For clarity, can I confirm the points where the UART measures the timed difference between received bytes. Is it between the end of the stop bit of the preceding byte and the beginning of the start bit of the next? Or is it between start bits? I couldn’t find anything in the docs that confirmed it.
From what I can see (@peter can confirm this), it’s between RXNE interrupt handler invocations, which essentially means between stop bits - ie it’s not the line idle time, you’d have to subtract that yourself, but it’s a known quantity.
That’s right, it’s the interval between the instant a byte is received, and the instant the next byte is received. So it’s between the stop bits of valid frames – invalid frames, glitches etc. don’t count.
This addition of this and UART.settxactive() is a major step forward. Still a couple of questions:
- i understand a frame can as such only get detected when there is effectively a next frame arriving (ie by compaing the measured inter-frame time to what you would minimally see as a required gap length). So,with very infrequent frames on the bus (I have such an application), parsing of the last frame received can potentially be delayed significantly. Correct ?
- any particular reason why the Modbus libraries do not make use of this capability ?(at least,I didn’t find it inthe code).
No, parsing isn’t affected - no bytes are delayed. If you want to look for a gap bigger than a certain amount before you parse the already-received data, then use an imp.wakeup timer.
The MODBUS libs were written before these features shipped. Yes, they should be updated at some point.
not sure I understand. You only know how much the gap was when receiving the first byte of the next frame. As such, I would assume parsing can only start when such next frame is arriving. If that is ‘long’ after the just received frame, parsing would also be delayed equally long. At least that’s what Iunderstand out of the docs…

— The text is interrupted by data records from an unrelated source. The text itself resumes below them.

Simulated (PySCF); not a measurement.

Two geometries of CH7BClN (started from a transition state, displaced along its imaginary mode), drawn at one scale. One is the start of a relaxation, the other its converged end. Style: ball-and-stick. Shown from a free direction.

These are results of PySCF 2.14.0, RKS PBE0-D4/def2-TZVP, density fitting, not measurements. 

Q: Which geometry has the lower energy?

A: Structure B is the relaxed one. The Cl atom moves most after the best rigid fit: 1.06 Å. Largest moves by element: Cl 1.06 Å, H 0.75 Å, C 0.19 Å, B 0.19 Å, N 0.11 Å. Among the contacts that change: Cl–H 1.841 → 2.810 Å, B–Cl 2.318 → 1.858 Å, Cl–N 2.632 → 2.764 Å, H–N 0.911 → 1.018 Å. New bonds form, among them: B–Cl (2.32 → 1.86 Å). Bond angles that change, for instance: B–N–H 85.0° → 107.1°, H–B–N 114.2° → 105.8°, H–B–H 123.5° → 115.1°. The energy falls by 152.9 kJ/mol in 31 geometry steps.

No, because you can set a timeout timer (when the last byte - of the last packet - was received) and process the packet there as you know that the delay between packets was at least the timeout time.
This timeout timer can be very short. The inter-packet delay of MODBUS is pretty short, for example. Here, TIMING_ENABLED is more about separating fast-arriving packets on the wire without needing to run code in this gap.
you can read my mind. This is exactly what I just did with a combination of imp.wakeup and imp.cancelwakeup.
Works well. Fast arriving packets are processed with minimal delay and the wakeup timer is processing them after a max period of silence (25msecs in my case)
I’ve used imps as MODBUS masters and slaves extensively. If you are operating only as a master, you don’t need the TIMING_ENABLED feature, but it is useful for slave mode, particularly if your imp is busy juggling another responsibilities as well.